How to Sequence Growth Tests
Growth Mar 10, 2019
When looking to drive growth for your startup, it’s highly unlikely that you’ll run out of ideas to execute on. If you’ve hit that point then I’d urge you to bring in some outside help — a stranger, perhaps — to look at your product and to offer candid feedback. Solicit people to poke holes in your model — you need to keep innovating to survive.
For the rest of you — you’ll probably hit a point sometime soon where you have too many ideas, and realize that you’ll only be able to execute on 10% of them at best due to various constraints — time, money, or more likely, resources. What’s more — as time passes, what once seemed like a viable test idea may have become irrelevant because of core product changes, company direction changes, changes to the value prop — you name it! So, how do you make sure that the tests that you are running are the right ones to be running at the right time? It’s all about planning around effort and impact.

At Upside, we measured effort and impact of a test on a scale of 1–5. For effort, a 1 is “very easy” and a 5 is “very hard.” For impact, a 1 is “huge potential impact” and 5 is “small impact.” Here’s how we looked at it:
Effort
1 — very easy
2 — easy
3 — medium
4 — hard
5 — very hard
Impact
1 — huge potential impact
2 — large potential impact
3 — good impact
4 — unsure of impact
5 — low impact
In the early days of growth testing, it’s relatively easy to pick off a large number of “1 and 1” efforts to impact tests. This is what we often call “low hanging fruit” — the things that we can almost instantly deploy that should generate a huge impact on your goals. In the early stages, you’ll want to make sure you are running a large number of low or fairly-low effort tests that drive high impact, alongside higher effort tests that also drive high impact. Focus on impact, and brutally prioritize your time and tests that way. Your test plan should look something like this:
Test 1
Effort — 1
Impact — 1
Test 2
Effort — 1
Impact — 1
Test 3
Effort — 2
Impact — 1
Test 4
Effort — 2
Impact — 1
As your product matures, you’ll typically have to work increasingly harder to produce high effort low impact tests. It’s just the nature of optimization — you hope that your early tests move the needle and as a result, you make it harder to reach the same impact with low effort. This isn’t a bad thing! It means you’ve probably got product/market fit, and that the growth flywheel is spinning! Congratulations!

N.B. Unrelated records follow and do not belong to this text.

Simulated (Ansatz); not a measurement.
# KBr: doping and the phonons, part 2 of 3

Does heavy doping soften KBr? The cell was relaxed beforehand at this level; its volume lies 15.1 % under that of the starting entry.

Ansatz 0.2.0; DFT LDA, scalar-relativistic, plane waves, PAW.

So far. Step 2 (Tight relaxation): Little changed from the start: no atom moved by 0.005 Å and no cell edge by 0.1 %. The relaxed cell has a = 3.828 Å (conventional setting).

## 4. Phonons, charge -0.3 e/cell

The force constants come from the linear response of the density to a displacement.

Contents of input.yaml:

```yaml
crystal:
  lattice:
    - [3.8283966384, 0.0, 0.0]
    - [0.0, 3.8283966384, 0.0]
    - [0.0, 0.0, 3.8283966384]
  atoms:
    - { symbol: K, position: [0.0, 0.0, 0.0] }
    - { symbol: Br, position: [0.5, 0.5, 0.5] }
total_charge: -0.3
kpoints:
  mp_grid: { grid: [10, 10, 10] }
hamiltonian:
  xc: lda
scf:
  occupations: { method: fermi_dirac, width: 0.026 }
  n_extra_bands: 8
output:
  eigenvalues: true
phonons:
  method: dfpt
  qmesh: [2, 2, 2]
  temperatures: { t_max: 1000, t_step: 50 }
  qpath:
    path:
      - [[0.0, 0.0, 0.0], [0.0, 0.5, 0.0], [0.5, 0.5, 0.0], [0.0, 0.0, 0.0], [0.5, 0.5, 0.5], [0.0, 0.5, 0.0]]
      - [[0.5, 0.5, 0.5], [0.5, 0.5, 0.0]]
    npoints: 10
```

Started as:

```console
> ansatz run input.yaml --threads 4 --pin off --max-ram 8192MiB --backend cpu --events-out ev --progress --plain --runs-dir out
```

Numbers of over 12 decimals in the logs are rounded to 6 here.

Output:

At Upside, when we had a test idea we’d look at it through the lens of goal/hypothesis as well as effort/impact. The general ratio we look for is somewhere around 75% medium or high impact, low effort tests and 25% higher impact, higher effort tests. In one low effort, high impact test we simply wanted to see if we could get business travelers to sign up for a special offer by popping up an email capture modal. That test took 15 mins to bake and resulted in a point-level improvement in conversion rate across the board. It’s rare to get such big wins so easily, but you should strive to ideate and launch as many of these “low hanging fruit” tests as possible.
You’ll want to spend some time each week making sure to clean out or de-prioritize test ideas that once seemed like great ones, but are now no longer relevant. We take a few minutes of each week to “prune” the older ideas. Tactically, we also put our test ideas into a sortable list so that we can easily see what our 1 effort 1 impact ideas are, and keep them bubbled up to the top.